I feel like I’ve just discovered something that everyone else has known for years. Tucked away in a corridor inSevierville, TN, there are wonderful pictures of our national parks by Stan Jorstad, a leader in panoramic photography.
Now notice that I didn’t say “hidden away” or that it’s a secret that I’ve just uncovered.
I don’t want to be like that joker who said that he just discovered the abandoned houses in Elkmont. And the mainstream media jumped on it.
No, anyone can admire these Jorstad photos for free, without being a national park insider. The exhibit is at the Great Smoky Mountains Association (GSMA) visitor center in Kodak, Tennessee on TN 66 (3099 Winfield Dunn Parkway, 1.25 miles from Interstate Exit 407). The GSMA visitor center and bookstore shares space with the Sevier County Visitor Center on one side of the building.
The twenty-four panoramic photographs are hung in the hallway between those two organizations. They were at the Sugarlands visitor center before that, but I didn’t pay attention, then.
Jorstad was friends with Ansel Adams and Elliot Porter. He was the first professional photographer to capture the breathtaking beauty of every one of our national parks. How lucky we are to have those, but I wonder how many people have seen them.

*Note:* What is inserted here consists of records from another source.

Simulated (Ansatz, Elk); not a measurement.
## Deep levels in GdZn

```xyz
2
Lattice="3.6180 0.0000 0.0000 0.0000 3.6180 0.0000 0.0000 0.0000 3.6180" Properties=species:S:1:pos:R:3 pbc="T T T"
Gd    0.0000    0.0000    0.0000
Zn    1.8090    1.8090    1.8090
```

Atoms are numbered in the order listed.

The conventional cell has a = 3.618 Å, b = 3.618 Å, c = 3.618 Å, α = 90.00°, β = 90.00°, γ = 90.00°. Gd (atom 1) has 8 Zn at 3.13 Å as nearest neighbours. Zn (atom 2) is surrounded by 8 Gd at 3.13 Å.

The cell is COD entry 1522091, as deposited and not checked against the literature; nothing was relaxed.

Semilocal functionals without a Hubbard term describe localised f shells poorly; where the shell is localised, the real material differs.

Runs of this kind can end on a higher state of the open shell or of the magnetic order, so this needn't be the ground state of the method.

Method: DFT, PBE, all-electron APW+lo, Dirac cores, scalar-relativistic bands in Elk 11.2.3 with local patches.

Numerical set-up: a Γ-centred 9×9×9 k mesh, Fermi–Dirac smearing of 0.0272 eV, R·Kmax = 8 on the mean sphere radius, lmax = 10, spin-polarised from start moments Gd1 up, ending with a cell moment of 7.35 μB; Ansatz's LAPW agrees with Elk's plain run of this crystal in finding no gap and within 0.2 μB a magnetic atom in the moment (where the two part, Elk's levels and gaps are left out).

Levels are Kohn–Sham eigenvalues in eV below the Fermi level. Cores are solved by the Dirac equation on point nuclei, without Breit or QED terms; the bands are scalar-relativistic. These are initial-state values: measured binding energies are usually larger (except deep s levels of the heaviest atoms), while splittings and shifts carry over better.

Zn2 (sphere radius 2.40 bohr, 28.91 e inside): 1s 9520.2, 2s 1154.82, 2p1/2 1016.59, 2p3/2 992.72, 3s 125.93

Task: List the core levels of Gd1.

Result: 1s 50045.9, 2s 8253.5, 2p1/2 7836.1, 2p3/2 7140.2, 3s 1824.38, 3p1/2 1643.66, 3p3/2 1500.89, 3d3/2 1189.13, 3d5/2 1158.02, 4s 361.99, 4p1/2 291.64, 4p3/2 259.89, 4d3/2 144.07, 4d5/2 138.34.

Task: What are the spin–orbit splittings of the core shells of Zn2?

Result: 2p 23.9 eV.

I love to discover something like this, tucked away and hiding in plain sight. I had been to all the GSMA visitor centers but I went to the one in Sevierville, years ago before I was on the board of directors and before I really paid attention to what was in these spaces.
So go to the GSMA visitor center. Buy a bear or a book and take the time to look at the Jorstad photographs. If you’ve seen the pictures, let me know.